There are no published phone numbers for "customer service" for Etihad. But there is a sales number. I call. The man on the sales desk is extremely helpful. He wants to swap the ticket at no cost but a) it's not supposed to be swapped at all, apparently, and b) if he did swap it he would have to impose a substantial penalty, disproportionate to the original ticket price. His manager was, similarly sympathetic. But, he said, he could not even telephone the Customer Service department because a) despite the fact it's a global, round the clock business, their complaints department work 9-5, Monday to Friday, UK time and b) even if it was within those hours, the complaints department don't publish a phone number so even he can't call them.

A month or so later, still no reply to my e-mails, so I again posted a note on social media. Again, I got a blank e-mail. I complained,. They re-sent in plain text. It said:

Thank you for your response.

It is clear from your correspondence that you remain unhappy and I am naturally disappointed that you feel let down. However, whilst I acknowledge your concerns I am sorry to advise you that we are not able to increase our offer of 20,000 miles. Please accept my apologies for any disappointment caused.

If you would like to accept the Etihad Guest miles offer, please do let me know by return, and I will ensure the needful is done.

Mr Morris, we do realize that you have a choice of airlines. However, I sincerely hope that, in spite of your disappointment, you will choose to fly with us again in the future.

Yours sincerely

[name removed]
Guest Relations Officer

I replied promptly, now aware that it is more than three months after the event and increasingly mindful of that post from a victim of another Etihad failure that warned of how the airline dealt with his complaint. I wondered if showing my anger with a hint at bad language might encourage them to pass the complaint to a manager.

At last. An e-mail in plain text.

It seems to me that there is an intention within Etihad to ensure that my complaint is dealt with at the lowest available level.

At the airport, where your action cost me a whole day of effective work, your managers refused to speak to me.

Since then, all I have had is juniors telling me, in effect, to stop wasting their time and - even more annoyingly - wasting my time.

Let me make this clear: the original failure was bad. The compounding of the failure with the result that I have spent far too much additional time is worse.

Etihad's customer service is a disgrace.

It can be summarised as "we will do what we want, if customers are inconvenienced, then that's tough. We will make derisory offers in compensation which are of no benefit to the customer with the result that the offers we make will not be taken up. And we will mess about, causing the customer as much annoyance and costing the customer as much time as possible so that he just goes away."

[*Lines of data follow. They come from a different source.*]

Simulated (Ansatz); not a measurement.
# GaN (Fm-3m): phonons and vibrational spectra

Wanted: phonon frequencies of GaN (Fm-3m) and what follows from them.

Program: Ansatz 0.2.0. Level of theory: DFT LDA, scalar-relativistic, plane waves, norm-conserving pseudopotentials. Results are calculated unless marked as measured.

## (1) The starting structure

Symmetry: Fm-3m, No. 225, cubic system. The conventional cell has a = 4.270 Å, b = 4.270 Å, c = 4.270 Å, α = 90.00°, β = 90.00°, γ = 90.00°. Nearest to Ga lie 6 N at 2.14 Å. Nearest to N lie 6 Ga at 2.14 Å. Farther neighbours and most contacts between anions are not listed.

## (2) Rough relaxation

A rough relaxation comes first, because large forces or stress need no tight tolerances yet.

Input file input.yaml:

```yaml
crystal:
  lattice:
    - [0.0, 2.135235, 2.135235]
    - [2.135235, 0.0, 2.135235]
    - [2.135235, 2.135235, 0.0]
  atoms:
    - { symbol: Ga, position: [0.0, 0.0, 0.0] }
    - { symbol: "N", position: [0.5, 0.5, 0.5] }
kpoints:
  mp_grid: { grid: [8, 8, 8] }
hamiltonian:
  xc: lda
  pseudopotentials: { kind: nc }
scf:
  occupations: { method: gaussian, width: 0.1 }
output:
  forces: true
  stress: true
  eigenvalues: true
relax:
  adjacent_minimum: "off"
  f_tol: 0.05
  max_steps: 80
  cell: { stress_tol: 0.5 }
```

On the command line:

I have a ticket booked, the other half of the ticket I sadly bought from the UK in December. I will use it simply because it is paid for. I will not be happy. I know you are going to disappoint even against low expectations.

The "offer" of 20,000 miles is derisory. It is of absolutely no value to me unless it is sufficient for an upgrade on at least one of the legs of the trip in April. So far as I can tell, it is not.

Offering me miles on an airline that I will never again travel on is, to all intents and purposes, no compensation at all and fits exactly with the "get lost you pain in the a**e" attitude that started at the gate for the aircraft you would not let me board and continued throughout.

I think you have misunderstood: I am not disappointed. Disappointed was on the flight where you had under-loaded food options so there was little choice by the time the trolley got to me. Disappointed is the initial error where we were sent to the wrong gate. No, this is not disappointment. This is unbridled anger at the "f*** you attitude of an airline that proudly tells everyone about its service. In the air, yes. On the ground? Far below any acceptable level.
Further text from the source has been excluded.